Davante Adams loved playing football with Aaron Rodgers. But the former Packers receiver was tired of an apparent growing narrative that his success was largely due to catching passes from a four-time league MVP and future Hall of Fame quarterback.
Adams, by virtue of his success without Rodgers last season, feels that he has put that narrative to rest. He said he felt vindicated when he was named All-Pro for the third consecutive season, which kept alive his pursuit of Jerry Rice's receiving record of five straight All-Pro nods from 1992-96.
"Now people can't say that," Adams says of the comments regarding his success being tied to Rodgers, via The Ringer. "That'll never be the narrative ever again. ... It proved that I am me. A quarterback doesn't make me. … I make me. And I can do it consistently at this level."
Adams, 30, is closing in on some significant career milestones that will beef up his future Hall of Fame chances. He's less than 400 yards away from becoming the 53rd player with 10,000 career receiving yards. Adams is 231 catches away from becoming just the 15th player to reach 1,000 career grabs. Already tied for 15th all-time with 87 touchdown catches, Adams could possibly become the 11th wideout to catch 100 career touchdowns by the end of this season.
All of those numbers, Adams feels, wouldn't have been fully appreciated by those on the outside had he continued to play with Rodgers, who is starting a new chapter in his career after joining the Jets this offseason. Regardless of what happens in the future, Adams believes that he has proven that his success is not dependent on playing with a Hall of Fame level quarterback.
"That's why [last] season meant a lot," Adams said. "Even if I went and played like dog shit next year, they can't say it. Because now I've already proved it throughout the course of a season, played every game, and put together a résumé that says I do not need. ... You can erase all the numbers. You can just write in: He didn't need Aaron Rodgers."
Adams will surely be a future Hall of Fame lock should be match Rice's record. Like Adams, Rice proved later in his career that he could continue to put up big numbers with a different quarterback. After he enjoyed a prolific partnership with Joe Montana (that included a pair of Super Bowl wins), Rice was just as dominant when left-handed Steve Young became the 49ers' starting quarterback when Rice was entering his seventh season. Rice's All-Pro streak actually took place with Young as his quarterback, not Montana.

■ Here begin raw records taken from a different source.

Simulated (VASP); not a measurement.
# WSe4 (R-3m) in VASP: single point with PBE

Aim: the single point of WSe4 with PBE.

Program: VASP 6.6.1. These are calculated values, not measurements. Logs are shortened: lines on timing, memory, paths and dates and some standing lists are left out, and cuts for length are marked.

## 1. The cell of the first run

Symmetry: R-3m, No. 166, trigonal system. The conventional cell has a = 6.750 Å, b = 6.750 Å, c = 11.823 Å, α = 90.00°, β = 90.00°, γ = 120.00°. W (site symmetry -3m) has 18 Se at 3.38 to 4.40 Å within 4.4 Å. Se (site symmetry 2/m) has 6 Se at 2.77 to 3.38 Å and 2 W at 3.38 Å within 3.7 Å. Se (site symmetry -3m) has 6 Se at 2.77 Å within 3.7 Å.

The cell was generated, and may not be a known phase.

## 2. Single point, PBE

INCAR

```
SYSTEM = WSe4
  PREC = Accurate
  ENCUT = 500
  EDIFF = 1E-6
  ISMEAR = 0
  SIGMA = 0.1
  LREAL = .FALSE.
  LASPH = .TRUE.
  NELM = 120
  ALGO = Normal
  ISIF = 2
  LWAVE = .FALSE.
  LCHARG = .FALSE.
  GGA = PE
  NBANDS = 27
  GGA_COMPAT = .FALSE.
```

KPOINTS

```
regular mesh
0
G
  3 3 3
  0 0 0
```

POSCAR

A Super Bowl would also do wonders for Adams' future Hall of Fame chances. While they didn't win it, a then 40-year-old Rice played an integral role in the Raiders making it to the big game 21 years ago. Adams is looking to mimic Rice by helping the Raiders make it back to the big game for the first time since 2002.
"My goal is to win a Super Bowl with this team," Adams said. "And that's why I didn't come here to just be cute with Derek.
"It is to really try and have a shot and change this organization."